Tuesday, November 21, 2017 1:00 am
GiaQuinta vying to lead Democratic caucus
NIKI KELLY | The Journal Gazette
INDIANAPOLIS – State Rep. Phil GiaQuinta, Fort Wayne, is jockeying to become the next leader of the House Democratic caucus.
He is one of at least three members seeking support for the post after House Minority Leader Scott Pelath announced Sunday he would not seek re-election and would resign his leadership post this week.
Pelath of Michigan City was first elected to the House in 1998. He was chosen to lead the Democratic caucus in 2012. He is leaving to spend more time with his young family.
His last day as leader will be today, which is Organization Day for lawmakers. It is possible – though unlikely – that the House Democrat caucus would vote for a new leader then. The race could last a few weeks.
“At this point I'm throwing my hat in the ring and running,” GiaQuinta said. “I'm running on my résumé of hard work. I try to lead by example.”
He hasn't spoken to each of the 30 members of the caucus but is making his way through the group and is getting a good response.
Others said to be interested in the spot are Rep. Cherrish Pryor, Indianapolis, and Rep. Dan Forestal, Indianapolis.
GiaQuinta has an edge over the two in experience – representing District 80 since 2006.
His district comprises south-central Fort Wayne. He also is the appointed assistant minority leader and ranking minority member of the House Public Policy committee, a group that hears contentious issues such as alcohol, guns, abortion and gaming.
Forestal – an Indianapolis firefighter – joined the House in 2012 and Pryor – chair of the Indiana Black Legislative Caucus – in 2008.

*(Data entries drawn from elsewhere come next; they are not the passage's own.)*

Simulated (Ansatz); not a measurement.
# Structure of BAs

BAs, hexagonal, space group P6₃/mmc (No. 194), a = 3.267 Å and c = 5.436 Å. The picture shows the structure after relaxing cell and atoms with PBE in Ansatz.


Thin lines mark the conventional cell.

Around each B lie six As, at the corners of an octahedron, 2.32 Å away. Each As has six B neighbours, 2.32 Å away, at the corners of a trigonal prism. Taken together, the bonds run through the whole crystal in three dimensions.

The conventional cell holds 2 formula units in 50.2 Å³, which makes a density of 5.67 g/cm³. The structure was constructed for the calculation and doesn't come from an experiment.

GiaQuinta has worked with Republicans to pass several bills, including local legislation for the Allen County-Fort Wayne Capital Improvement Board and language last year to aid a local beer distillery.
He is better known for his behind-the-scenes work in recruiting candidates and fundraising for the caucus. He said he was only outraised by Pelath.
A soft-spoken guy, GiaQuinta said there are plenty of others in the caucus who can give a fiery speech.
“I'm quick on my feet and can get up there and give our side of the argument and ask good questions of the Republican authors,” he said.
GiaQuinta works as the utilities services manager for City Utilities, and holds a bachelor's degree from Indiana University. He replaced his deceased father, Ben GiaQuinta, in the Legislature.